We've already gone through a previous accelerator, done some fundraising (below series A) and have employees. Moving would be difficult for us since our key business is in fashion (we're in NYC) and also employees. As founders we're happy to go down to SF once in a while, but the remote option would suit us perfectly.
I'm just concerned if they're going to cut out later stage startups who have fundraising but re-launched or pivoted.
Can you let me know the timelines for the following,
1. When are we likely to have our interview?
2. When are we expected to kickstart our work?
We are currently working in a company. Answers to the above questions will help us to plan on quitting our regular job.
The main thing is to save money while you are working! It gives you freedom.
If your school policies are as flexible as mine (I was at CMU, which is awesome when it comes to leaves), definitely consider taking a semester off.
5 years down the line, it won't matter that much. So it's not the big battle you should be fighting.
This program sounds amazing. We took 30K from a good friend and they took some equity. Can we still apply? We would be willing to forfeit on the 12K
We hope accepted teams will still apply to YC (the timeline for that will be a little bit later than the normal application period.
If you aren't accepted to YCF, you're definitely welcome to apply to YC W16 with no penalty as well -- try to make good progress though in the interim period.

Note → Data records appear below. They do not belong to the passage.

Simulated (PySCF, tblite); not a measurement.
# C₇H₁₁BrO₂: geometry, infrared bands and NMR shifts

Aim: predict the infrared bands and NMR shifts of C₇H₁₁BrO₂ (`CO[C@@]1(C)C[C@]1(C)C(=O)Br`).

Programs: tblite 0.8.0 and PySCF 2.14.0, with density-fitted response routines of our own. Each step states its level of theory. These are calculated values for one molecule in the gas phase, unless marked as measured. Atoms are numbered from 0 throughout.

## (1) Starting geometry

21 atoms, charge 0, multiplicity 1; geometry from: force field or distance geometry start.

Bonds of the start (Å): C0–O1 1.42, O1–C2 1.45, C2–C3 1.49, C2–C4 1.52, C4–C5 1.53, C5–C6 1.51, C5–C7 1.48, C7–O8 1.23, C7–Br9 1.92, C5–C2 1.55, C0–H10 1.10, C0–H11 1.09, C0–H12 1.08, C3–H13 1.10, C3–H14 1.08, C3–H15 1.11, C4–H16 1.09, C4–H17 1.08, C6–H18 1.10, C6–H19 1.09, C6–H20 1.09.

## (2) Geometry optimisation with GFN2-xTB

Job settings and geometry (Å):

12k can easily pay off 2-3 months rent, server costs, marketing stuff, even a few flights. That's mental peace for 12 weeks to build something with 100% focus. That's an extremely high value priviledge.
This should make sense for a lot of startups.
12k is a small sum of money in SF. Assuming the founders don't want to live together in a studio, looking at >5k month in just rent. Other costs of living are also high. This leaves almost nothing for any actual start up costs.
Makes some sense if you're 22 and have no dependents, but 12k wouldn't be persuasive for a Bay Area founder with a family.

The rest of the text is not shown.